Raj govt tables controversial bill, move challenged in HC
Jaipur: The Rajasthan government on Monday tabled a controversial bill that seeks to protect public servants and judges from prosecution and bar the media from reporting on allegations against them without its prior sanction sparking a legal challenge and protests inside and outside the state Assembly.
The Criminal Laws (Rajasthan Amendment) Bill, 2017 was introduced in the Assembly by Home Minister Gulabchand Kataria to replace an ordinance promulgated on September 7. It seeks to shield both serving and former judges, magistrates and public servants in the BJP-ruled state from being investigated for on-duty action without the government's approval. Monday was the first day of the 9th session of the Assembly.

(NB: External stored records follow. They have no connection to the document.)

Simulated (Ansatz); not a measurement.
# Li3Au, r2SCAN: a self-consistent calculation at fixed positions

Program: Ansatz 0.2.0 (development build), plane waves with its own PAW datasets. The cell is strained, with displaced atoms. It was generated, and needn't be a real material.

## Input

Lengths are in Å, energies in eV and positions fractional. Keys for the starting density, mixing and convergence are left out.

As the move by the Vasundhara Raje government drew widespread flak from various quarters, a BJP rebel MLA Ghanshyam Tiwari opposed the Bill. "This is a kala kanoon (black law), and I am against it," Tiwari told reporters. "It is undemocratic and unconstitutional."
But the Centre defended the bill with Union minister for law and justice PP Chaudhury saying it was a "balanced" measure keeping interests of everyone in mind.
Rajasthan Congress president Sachin Pilot and several party leaders were briefly detained by the police in Jaipur soon after they took out a march against the legislative measure. They were later released.
"We will not let the government pass the bill. We are strongly opposing it," Pilot told reporters after being released.
In the 200-member Rajasthan Assembly, BJP has 160 MLAs while the Congress has 24 members.
The state government while defending the bill said the measure was required to put an end to what it called an end to frivolous litigations against public servants.
The only aim of the ordinance is that people do not misuse section 156(3) CrPC to tarnish the image of honest officers by levelling baseless allegations, according to Kataria. From 2013 to 2017, 73 percent of the people probed under section 156(3) CrPC faced mental harassment although they were not guilty, he said.
The Editors Guild of India urged the Rajasthan government to withdraw the ordinance calling it "harmful".
Activist Bhagwat Gour filed a petition in the Jaipur bench of the high court challenging the ordinance, calling it "arbitrary and mala fide".
The petition contends that the Criminal Laws (Rajasthan Amendment) Ordinance, 2017, was "in contravention of fundamental rights as enshrined under Part-III of the Constitution of India", said Gour's counsel A K Jain.
He said that the ordinance was violative of Article 14 (equality before law), Article 19 (Freedom of Speech) and Article 21 (protection of life and personal liberty) of the Constitution).
In the Assembly, the opposition Congress strongly opposed the bill and staged a walkout. BJP MLA Ghanshyam Tiwari, who had expressed opposition to the ordinance, walked out of the Assembly twice when he was not allowed by the Speaker to raise a point of order.
Union Law Minister Ravi Shankar Prasad defended the Rajasthan government bill to protect judges, magistrates and public servants from being investigated without its prior sanction, saying the move seeks to stop motivated complaints and let honest officers work.
"What I have gathered is that the idea is that there should not be any motivated complaint. Officers were feeling harassed in discharging their duties," he told a press conference at the BJP headquarters.